Hey. I was able to figure out a few things as to how to implement the solution of Return Type at least. First of all, there are two apis that have been exposed by LLVM to us - dict_api_lp (Linear Probing), dict_api_sc (Separate Chaining). set_dict_api is used for setting which API to use depending on what kind of objects have been passed.

In the above mentioned place by @Thirumalai-Shaktivel, I added the following logic for a return-type of Dictionary.

case (ASR::ttypeType::Dict) : {
                    ASR::Dict_t* asr_dict = ASR::down_cast<ASR::Dict_t>(return_var_type0);
                    std::string key_type_code = ASRUtils::get_type_code(asr_dict->m_key_type);
                    std::string value_type_code = ASRUtils::get_type_code(asr_dict->m_value_type);
                    
                    std ::cout << "DICT DEBUG: " << key_type_code << " " << value_type_code << std :: endl;
                    
                    bool is_local_array_type = false, is_local_malloc_array_type = false;
                    bool is_local_list = false;
                    ASR::dimension_t* local_m_dims = nullptr;
                    ASR::storage_typeType local_m_storage = ASR::storage_typeType::Default;
                    int local_n_dims = 0, local_a_kind = -1;

                    llvm::Type* key_llvm_type = get_type_from_ttype_t(asr_dict->m_key_type, local_m_storage,is_local_array_type, is_local_malloc_array_type,is_local_list, local_m_dims, local_n_dims,local_a_kind);
                    llvm::Type* value_llvm_type = get_type_from_ttype_t(asr_dict->m_value_type, local_m_storage,is_local_array_type, is_local_malloc_array_type,is_local_list, local_m_dims, local_n_dims,local_a_kind);
                    int32_t key_type_size = get_type_size(asr_dict->m_key_type, key_llvm_type, local_a_kind);
                    int32_t value_type_size = get_type_size(asr_dict->m_value_type, value_llvm_type, local_a_kind);

                    set_dict_api(asr_dict);

                    return_type = llvm_utils->dict_api->get_dict_type(key_type_code, value_type_code, key_type_size,value_type_size, key_llvm_type, value_llvm_type);

                    // throw CodeGenError("DICT RETURN NOT IMPLEMENTED YET");
                    break;
                }

@certik @czgdp1807 After this, what else needs to be changed? I guess visit_Variable function also needs to changed, because it throws an error - throw CodeGenError("Variable type not supported " + std::to_string(x.m_type->type), x.base.base.loc);? We might need to update llvm_symtab?

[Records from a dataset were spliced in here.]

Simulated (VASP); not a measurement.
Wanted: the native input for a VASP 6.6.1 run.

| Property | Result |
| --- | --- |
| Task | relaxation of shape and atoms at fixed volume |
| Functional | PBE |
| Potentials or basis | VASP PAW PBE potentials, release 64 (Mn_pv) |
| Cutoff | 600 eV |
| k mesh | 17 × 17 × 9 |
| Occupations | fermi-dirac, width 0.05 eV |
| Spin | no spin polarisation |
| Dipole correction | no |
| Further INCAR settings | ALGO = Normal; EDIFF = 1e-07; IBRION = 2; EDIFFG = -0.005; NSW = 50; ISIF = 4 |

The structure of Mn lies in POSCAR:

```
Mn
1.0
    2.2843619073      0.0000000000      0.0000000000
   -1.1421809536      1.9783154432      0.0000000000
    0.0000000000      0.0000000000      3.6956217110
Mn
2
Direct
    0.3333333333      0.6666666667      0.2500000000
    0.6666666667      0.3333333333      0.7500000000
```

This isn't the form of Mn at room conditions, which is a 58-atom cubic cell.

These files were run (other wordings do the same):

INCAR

harshsingh-24 avatar Mar 18 '23 15:03 harshsingh-24

It seems like you have provided a description of the different freedoms we have in implementing dictionaries and some suggestions on how to approach implementing them.

There are different choices that can be made in implementing dictionaries, such as the hash function, load factor, resizing strategy, collision strategy, memory allocation, ordered vs unordered, and hash table vs red-black tree.

A good starting point is to choose default options for all of the above choices.

To allow users to select their own options, a type annotation can be used, such as x: Dict[hash3, loadfactor(5), resizing("x"), collision_strategy("list")].

Benchmarking can be used to choose good solid defaults.

A user-defined hash function can be added later for optimal performance.

Ideally, the hash function should be defined in the frontend language as well.

Ordered dictionaries can be implemented on top of unordered dictionaries by maintaining a data structure to track the order of key insertion nodes and another hash table of key -> node, but this may result in slower insertion and deletion due to the additional data structures. Overall, it seems like you have provided a good starting point for designing and implementing dictionaries with different options and flexibility.

rsaba5612 avatar Mar 29 '23 20:03 rsaba5612

Hey!! Can you give an example of Support nested dictionaries, tuples as keys, list as values which I can initially work on and then incrementally I will add support for each such type. Basically, my doubt is in what order should I go implementing the above feature? @czgdp1807 @certik

I feel that I should go with nested dicts as value support first and then should try for other data types? As per my knowledge, A Dictionary keys of a Dictionary must be unique and of immutable data type such as Strings, Integers, Floats, tuples (Hashable Types) but the values can be repeated and be of any type.

harshsingh-24 avatar Apr 07 '23 18:04 harshsingh-24

@czgdp1807 I have completed the task Support passing dict as function arguments and return value of functions in the above checklist. What should I work on next? @certik

harshsingh-24 avatar Apr 09 '23 15:04 harshsingh-24

Hello @czgdp1807 is this project still available for GSoC or is this completed?

aryangupta701 avatar Mar 23 '24 18:03 aryangupta701